These guys play childhood buddies, all of whom played for the same grade school basketball team. They are reunited some thirty years after hearing that their beloved coach passes away. The coach guided their team to a championship, teaching them life lessons in the process. Families in tow, the adult friends convene at a lake house for a few days of rest and relaxation following the funeral service. They reminisce, compare and contrast their lives, and try to show their kids how to enjoy the great outdoors. A very tacked on subplot slowly emerges, concerning their rival team who never quite got over losing the championship. These sore losers are looking for a rematch to set the record straight.

Grown Ups is an easygoing family film that passes by fairly painlessly. Never swinging for the fences, these comic actors spar gently with each other. Belly laughs are far and few between, but the chuckles are there depending on your taste for cheap humor. At times, Sandler and co-writer Fred Wolf seem to be digging for something slightly deeper. But rather than burden the movie with anything actually reflective about the aging and maturation process, they settled for pratfalls and featherweight bawdy sight gags. Reduce your expectations to zero, and you’ll very likely find yourself vaguely entertained.

Helping matters somewhat are the actresses cast as the men’s wives. Instead of generic nobodies, a trio of skilled women were brought aboard. Salma Hayek is the fashionista wife of Sandler’s character. Maria Bello is Kevin James’ better half, still breastfeeding her four year old son (who provides the funniest moments of the movie). Former SNL cast member Maya Rudolph plays the ballbusting wife of Chris Rock’s milquetoast househusband. Stealing a few scenes as Rob Schneider’s senior citizen wife is Joyce Van Patten. If the thought of Rob Schneider swapping spit with an elderly woman brings a smile to your face rather than queasiness to your gut, this is your movie.

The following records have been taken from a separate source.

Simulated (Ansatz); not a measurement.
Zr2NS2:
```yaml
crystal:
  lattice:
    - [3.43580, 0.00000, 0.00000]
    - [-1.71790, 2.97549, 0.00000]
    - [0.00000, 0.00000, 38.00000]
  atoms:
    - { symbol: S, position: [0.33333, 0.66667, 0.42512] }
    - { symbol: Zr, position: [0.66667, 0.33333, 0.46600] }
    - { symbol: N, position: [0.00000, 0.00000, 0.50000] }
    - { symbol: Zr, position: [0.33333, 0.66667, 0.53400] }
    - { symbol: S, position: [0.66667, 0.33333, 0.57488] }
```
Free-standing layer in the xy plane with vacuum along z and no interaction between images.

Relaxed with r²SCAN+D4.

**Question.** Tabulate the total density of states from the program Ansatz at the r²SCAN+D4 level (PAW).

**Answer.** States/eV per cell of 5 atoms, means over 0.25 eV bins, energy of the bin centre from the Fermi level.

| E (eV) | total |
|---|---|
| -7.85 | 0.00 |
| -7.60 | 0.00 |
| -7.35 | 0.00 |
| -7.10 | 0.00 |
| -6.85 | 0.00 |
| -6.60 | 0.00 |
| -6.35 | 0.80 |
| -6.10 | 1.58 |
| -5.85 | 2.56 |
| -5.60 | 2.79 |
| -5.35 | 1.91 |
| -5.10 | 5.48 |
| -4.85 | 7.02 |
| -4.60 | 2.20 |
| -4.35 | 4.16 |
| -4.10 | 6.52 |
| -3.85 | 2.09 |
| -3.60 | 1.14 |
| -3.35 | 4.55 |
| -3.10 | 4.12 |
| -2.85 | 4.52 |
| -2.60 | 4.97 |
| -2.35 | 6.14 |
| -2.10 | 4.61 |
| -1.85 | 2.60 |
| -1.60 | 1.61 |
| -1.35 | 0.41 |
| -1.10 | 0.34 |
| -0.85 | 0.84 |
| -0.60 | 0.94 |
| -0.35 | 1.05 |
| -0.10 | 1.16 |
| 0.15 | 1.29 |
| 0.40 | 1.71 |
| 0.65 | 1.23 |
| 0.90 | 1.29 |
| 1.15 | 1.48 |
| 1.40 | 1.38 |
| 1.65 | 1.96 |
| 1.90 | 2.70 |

The inevitable basketball rematch between two groups of out of shape, middle-aged guys is an anticlimax. The movie had been coasting on fumes for awhile by that point, and during the last fifteen minutes or so it completely loses momentum. Grown Ups will probably play best for young teenagers. Super uptight parents may balk at some of the crude humor, but nothing here will scar anyone.

The DVD has a few supplements, all of which are barely worth mentioning. A couple gag reels and a promotional piece featuring some superficial cast interviews all that is included.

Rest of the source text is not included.